I hold the Guinness World Record for Nordic curls. People ask me about it regularly, and the conversation almost always goes the same way. They want to know the number. They want to know how I trained for it. They want to know what it felt like. And those are all fine questions. But the question I wish more people would ask is this: why does this exercise matter?
Because the truth is, I did not pursue the record because I wanted my name in a book. I pursued it because the Nordic curl is, in my professional opinion, one of the most important exercises most people have never heard of. And if holding a world record is what it takes to get people to pay attention to their hamstrings, then that is a trade I am happy to make.
What Is a Nordic Curl?
The setup is simple. You kneel on the ground. Someone holds your ankles, or you anchor them under something solid. Then you slowly lower your body forward, keeping your hips extended, controlling the descent with nothing but your hamstrings. When you can no longer hold it, you catch yourself with your hands and push back up to do it again.
If you have never tried one, let me set your expectations: most people cannot do a single controlled rep. Not because they are weak in any general sense, but because the Nordic curl demands eccentric hamstring strength at long muscle lengths. And that is precisely the kind of strength that most training programs neglect.
The Science of Eccentric Training
When your muscle lengthens under load, that is eccentric contraction. When it shortens, that is concentric. Most exercises emphasize the concentric phase. You curl the weight up. You press the bar overhead. You pull yourself to the bar. The lowering part is treated as an afterthought, something you do on the way to the next rep.
But research over the past two decades has made something clear: eccentric strength is not just important. It is foundational. It is the primary mechanism by which your muscles protect your joints. When you run, when you land from a jump, when you decelerate on a field or a court, it is eccentric strength that keeps your body from falling apart.
The hamstrings are particularly vulnerable. They cross two joints, the hip and the knee, which means they are constantly being asked to manage force across multiple planes of motion. Hamstring injuries are among the most common in sport, and the reinjury rate is staggering. Once you tear a hamstring, you are significantly more likely to tear it again.
The Nordic curl directly addresses this. By training the hamstrings eccentrically at long muscle lengths, you build resilience exactly where the muscle is most vulnerable. Multiple systematic reviews have shown that Nordic curl programs reduce hamstring injury rates by as much as 51%. In professional soccer, which has some of the highest hamstring injury rates of any sport, Nordic curl protocols have become standard practice.
My Journey to the Record
I started doing Nordic curls years before the record was on my radar. As a D1 athlete at Marquette, I dealt with enough injuries to develop a deep interest in injury prevention. When I began studying exercise science seriously, the Nordic curl kept appearing in the literature as one of the most effective interventions for hamstring health.

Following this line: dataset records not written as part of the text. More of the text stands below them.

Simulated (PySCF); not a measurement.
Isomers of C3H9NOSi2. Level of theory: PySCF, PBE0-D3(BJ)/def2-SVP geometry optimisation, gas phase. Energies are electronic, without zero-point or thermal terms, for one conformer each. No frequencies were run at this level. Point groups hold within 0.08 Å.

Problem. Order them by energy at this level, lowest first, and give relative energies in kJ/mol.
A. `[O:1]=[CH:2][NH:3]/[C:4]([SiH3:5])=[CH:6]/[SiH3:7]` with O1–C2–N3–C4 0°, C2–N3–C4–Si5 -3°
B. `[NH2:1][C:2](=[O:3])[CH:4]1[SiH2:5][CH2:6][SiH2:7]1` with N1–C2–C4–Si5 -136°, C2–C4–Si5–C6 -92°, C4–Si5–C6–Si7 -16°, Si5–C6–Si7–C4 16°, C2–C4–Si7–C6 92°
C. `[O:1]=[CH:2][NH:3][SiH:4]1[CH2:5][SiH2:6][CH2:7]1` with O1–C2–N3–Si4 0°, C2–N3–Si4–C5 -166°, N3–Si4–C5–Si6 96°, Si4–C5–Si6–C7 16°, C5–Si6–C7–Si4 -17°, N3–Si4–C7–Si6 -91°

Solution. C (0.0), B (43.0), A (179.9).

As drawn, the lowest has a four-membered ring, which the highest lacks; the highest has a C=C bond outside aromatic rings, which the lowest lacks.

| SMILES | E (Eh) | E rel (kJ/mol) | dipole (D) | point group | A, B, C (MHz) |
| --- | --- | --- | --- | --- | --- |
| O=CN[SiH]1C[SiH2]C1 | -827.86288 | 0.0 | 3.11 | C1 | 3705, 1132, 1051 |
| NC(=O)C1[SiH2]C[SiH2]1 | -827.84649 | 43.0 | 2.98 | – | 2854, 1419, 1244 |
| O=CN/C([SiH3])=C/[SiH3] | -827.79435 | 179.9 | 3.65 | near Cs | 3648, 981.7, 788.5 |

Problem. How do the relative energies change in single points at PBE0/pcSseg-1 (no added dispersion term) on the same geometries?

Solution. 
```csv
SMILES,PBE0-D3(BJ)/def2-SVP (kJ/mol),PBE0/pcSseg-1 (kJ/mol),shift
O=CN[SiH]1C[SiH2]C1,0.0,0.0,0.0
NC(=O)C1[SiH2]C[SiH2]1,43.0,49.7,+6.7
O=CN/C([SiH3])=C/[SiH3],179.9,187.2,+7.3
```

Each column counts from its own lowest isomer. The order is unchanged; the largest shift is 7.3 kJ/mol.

I added them to my own training first. Then to my clients' programs. I watched hamstring complaints drop. I watched athletes who had been dealing with recurring strains finally break the cycle. The exercise worked, consistently and reliably.
The world record attempt came later, and it was less about proving something to the world than it was about demonstrating a principle: that the exercises which matter most are rarely the ones that look impressive. Nobody films themselves doing Nordic curls for social media. There is no glamour in a controlled eccentric lowering. But the body does not care about glamour. It cares about being prepared for what life asks of it.
Why Most People Skip Them
Nordic curls are hard. Not hard in the way that makes you feel accomplished, like finishing a heavy deadlift. Hard in the way that makes you feel humbled. Most people, including people who consider themselves strong, will struggle with the most basic progression. And in a fitness culture that rewards visible effort and big numbers, an exercise that makes you feel like a beginner is not popular.
This is the pattern I see again and again, in the gym and in life. We gravitate toward the things that confirm our existing identity. If you think of yourself as strong, you do the exercises that let you demonstrate strength. The exercises that reveal weakness, the ones that show you where the gaps are, those get avoided. Not consciously. But consistently.
The body does not lie. It does not care about your identity as a strong person. It cares about whether the tissue can handle the load. And the hamstrings, trained properly through eccentric work, are the difference between an athlete who performs for decades and one who is constantly managing setbacks.
Three Takeaways
1. Eccentric strength is the foundation of injury prevention. Your muscles' ability to control lengthening under load is what protects your joints. The Nordic curl is one of the most effective ways to build this capacity in the hamstrings.
2. The exercises that matter most are often the ones you are avoiding. If it makes you feel like a beginner, that is probably a signal that you need it. Discomfort with an exercise is information about a gap in your preparation.
3. Start where you are, not where you think you should be. Use regressions. Use a band for assistance. Lower yourself two inches instead of all the way down. Build the capacity over time. The goal is not to perform the exercise. The goal is to become the kind of body that can perform it.
The Guinness World Record is a fact about me that people find interesting. But the real story is not about a number. It is about an exercise that most people ignore because it is unsexy, uncomfortable, and humbling. Those are exactly the qualities that make it essential.